Lords

Upper West Lothian Question

The historic vote in favour of a 100% elected House of Lords raises the prospect of the West Lothian Question being replicated in the upper chamber.

As you will know Westminster is a bicameral parliament which means that legislation is scrutinised by a secondary revising chamber. Due to our skewed constitution this set up results in English-only domestic legislation being scrutinised by Scottish and Welsh Lords - people like Neil Kinnock and Lord Falconer for example. Scotland, by contrast, has a unicameral system, meaning English Lords do not get to subject Scottish legislation to scrutiny.

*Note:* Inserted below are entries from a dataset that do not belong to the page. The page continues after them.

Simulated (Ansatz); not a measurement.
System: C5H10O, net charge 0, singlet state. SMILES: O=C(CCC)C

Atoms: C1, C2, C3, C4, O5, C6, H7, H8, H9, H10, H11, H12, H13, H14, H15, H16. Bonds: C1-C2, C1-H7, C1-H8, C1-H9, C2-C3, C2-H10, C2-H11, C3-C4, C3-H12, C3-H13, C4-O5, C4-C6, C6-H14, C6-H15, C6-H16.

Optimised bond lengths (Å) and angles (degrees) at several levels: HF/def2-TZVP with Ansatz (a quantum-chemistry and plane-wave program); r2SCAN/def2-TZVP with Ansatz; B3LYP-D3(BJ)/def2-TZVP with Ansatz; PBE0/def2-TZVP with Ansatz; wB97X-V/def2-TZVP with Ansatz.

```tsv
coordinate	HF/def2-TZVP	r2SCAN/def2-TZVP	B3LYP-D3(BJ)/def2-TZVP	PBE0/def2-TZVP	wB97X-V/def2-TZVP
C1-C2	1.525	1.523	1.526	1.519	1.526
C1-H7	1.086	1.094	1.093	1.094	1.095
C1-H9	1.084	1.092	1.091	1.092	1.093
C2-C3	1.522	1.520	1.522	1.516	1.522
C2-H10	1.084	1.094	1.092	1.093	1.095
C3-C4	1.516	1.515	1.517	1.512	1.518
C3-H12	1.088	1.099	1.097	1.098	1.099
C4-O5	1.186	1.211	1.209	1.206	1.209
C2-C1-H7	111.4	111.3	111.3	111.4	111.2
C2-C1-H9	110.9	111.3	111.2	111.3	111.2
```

In the past this glaring constitutional anomaly unfairness has been dismissed by Government ministers and the Department for Constitutional Affairs. They tell us that although the lower chamber is elected on a territorial basis the upper chamber is appointed and full of individuals rather than representatives of particular nations, regions or territories. By this logic there is no comparison with the West Lothian Question that occasionally bedevils the House of Commons because the House of Lords has no territorial basis and their Lordships are not territorial beasts. Complete bollocks of course, but that's their logic.

However, this logic could fall down with an elected House of Lords. Why should Lords elected by Scots get to vote on English legislation? That's the question that I will be asking.

In all probability the Government won't care what I say, but the Conservative Party just might. If the Tories are proposing English Votes on English Matters for the House of Commons then it stands to reason that the same principle should apply to a directly elected House of Lords.

If a geographical factor is introduced into the Lords, as proposed by Hazel Blears, then things could get very ugly indeed. But it really doesn't matter whether the Lords is directly elected or indirectly elected, or elected proportionately, because somewhere, at sometime, Scots will be electing yet more Scots to vote on English legislation.